In which Annie (high school teacher, mother of two young girls and a younger boy) and her aunt Deborah (children's bookseller, mother of two young women in their 20s) discuss children's books and come up with annotated lists.

Sunday, May 29, 2011

The inner life

Dear Annie,

Returning briefly to Brian Selznick, author of Wonderstruck (and many more): BEA has put up a video of his speech here.  I strongly recommend skipping the first five minutes and starting with his reading from the book. 

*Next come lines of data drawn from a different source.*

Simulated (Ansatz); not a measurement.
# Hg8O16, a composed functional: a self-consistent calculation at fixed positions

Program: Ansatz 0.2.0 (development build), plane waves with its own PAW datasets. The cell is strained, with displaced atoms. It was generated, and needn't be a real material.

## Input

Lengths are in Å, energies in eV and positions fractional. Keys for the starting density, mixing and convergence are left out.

Today I thought I'd mention another speaker from that lovely breakfast: Kevin Henkes (pronounced with two syllables).  We've both written about him, here, here and here.   His youngest picture books are gentle and sweet; his older mouse picture books are full of personality.  And his middle-grade chapter books are a bit uneven, although I'm about to mention a new one which I like a lot.

Henkes spoke about Little White Rabbit, and the care, skill and thought that goes into creating an apparently simple book.















The video  is an interview with him about it.  Little White Rabbit is hopping along and wondering what it would be like to be as tall as the trees, as green as the grass, as still as a stone, etc.  One of the themes that Henkes says he keeps coming back to is "children absorbed by the inner life."  Little White Rabbit is by himself, observing the world and wondering about it.

He read a bit from his new chapter book, Junonia.  It's the story of turning-ten-year-old Alice, who's on a beach vacation with her parents.  Several old friends who planned to join them can't make it, and an unexpected guest brings his troubled six year-old daughter.  Alice spends a lot of time thinking on her own: some of it a bit dreamy, some angry and hurt.  Her reaction to the six year-old is a combination of trying very hard for empathy, but really not liking the child's self-centeredness.  Henkes does it all with a deft touch.  Alice longs to find a rare shell, the junonia. One always wonders how an author will handle desire for a longed-for object in middle-grade novels.  Do we get the satisfaction of discovery?  Do we learn from disappointment?  This ending brings in the longings of one of the adults in a lovely and unexpected way.  I really liked it.